3. Restructure: Dion, Rasul (extend), and/or Knox (unlikely), Bates

4. Cut: Neal, Taron (50/50 chance), Hines, Harty

 

That gets us back into fairly decent cap position for 2024, continuing to kick the can, but not waste a prime Josh/Diggs year.

 

Then go into FA/draft focused on:

1. Wr2

2. DT: 1 tech (possible Daquan)

3. Safety: both SS and FS (seen Sean find Poyer/Hyde in 1 offseason...expect we go for 1 draft / 1 vet)
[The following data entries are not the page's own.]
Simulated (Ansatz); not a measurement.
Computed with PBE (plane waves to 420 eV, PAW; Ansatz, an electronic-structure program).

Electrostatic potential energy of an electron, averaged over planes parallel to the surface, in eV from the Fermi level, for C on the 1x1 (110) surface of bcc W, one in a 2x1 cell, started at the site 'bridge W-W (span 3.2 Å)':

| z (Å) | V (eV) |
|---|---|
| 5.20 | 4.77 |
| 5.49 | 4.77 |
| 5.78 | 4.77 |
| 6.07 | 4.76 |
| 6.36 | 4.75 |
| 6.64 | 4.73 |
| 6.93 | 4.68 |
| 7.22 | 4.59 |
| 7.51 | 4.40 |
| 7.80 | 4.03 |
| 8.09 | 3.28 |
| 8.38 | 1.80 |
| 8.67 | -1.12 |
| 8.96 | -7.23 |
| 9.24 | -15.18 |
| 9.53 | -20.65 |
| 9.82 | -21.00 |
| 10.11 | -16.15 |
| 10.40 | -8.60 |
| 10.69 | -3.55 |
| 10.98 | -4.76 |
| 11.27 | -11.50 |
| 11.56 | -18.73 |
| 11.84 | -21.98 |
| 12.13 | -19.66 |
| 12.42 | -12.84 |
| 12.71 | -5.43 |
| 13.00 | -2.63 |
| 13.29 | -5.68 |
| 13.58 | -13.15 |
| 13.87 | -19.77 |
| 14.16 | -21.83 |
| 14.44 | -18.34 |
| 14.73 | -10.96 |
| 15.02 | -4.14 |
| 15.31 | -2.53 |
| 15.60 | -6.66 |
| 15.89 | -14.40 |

4. Nickle corner- depending on Taron, I'd think we don't reset 4 starters in 1 offseason tho

5. Depth: Then go find 1 year vet deals/young depth at ALOT of positions- top of order would be DE

 

I could see draft focused on WR, Safety, DL, OL/C.  Need Elam to "develop" into at least our 3rd boundary corner.

 

Gabe, AJE, others will walk.  Need to be very strict with new long-term deals.  Either said player is a proven/likely budding star, or we let them walk.  1 year cheap deals for depth, ie: Dane, Cam, etc is fine.  

 

2024 will be a "retooling" year on defense, but has potential to put our offense in a great position for success.  Hit on Wr2 and a younger compliment to Cook, this offense could take off.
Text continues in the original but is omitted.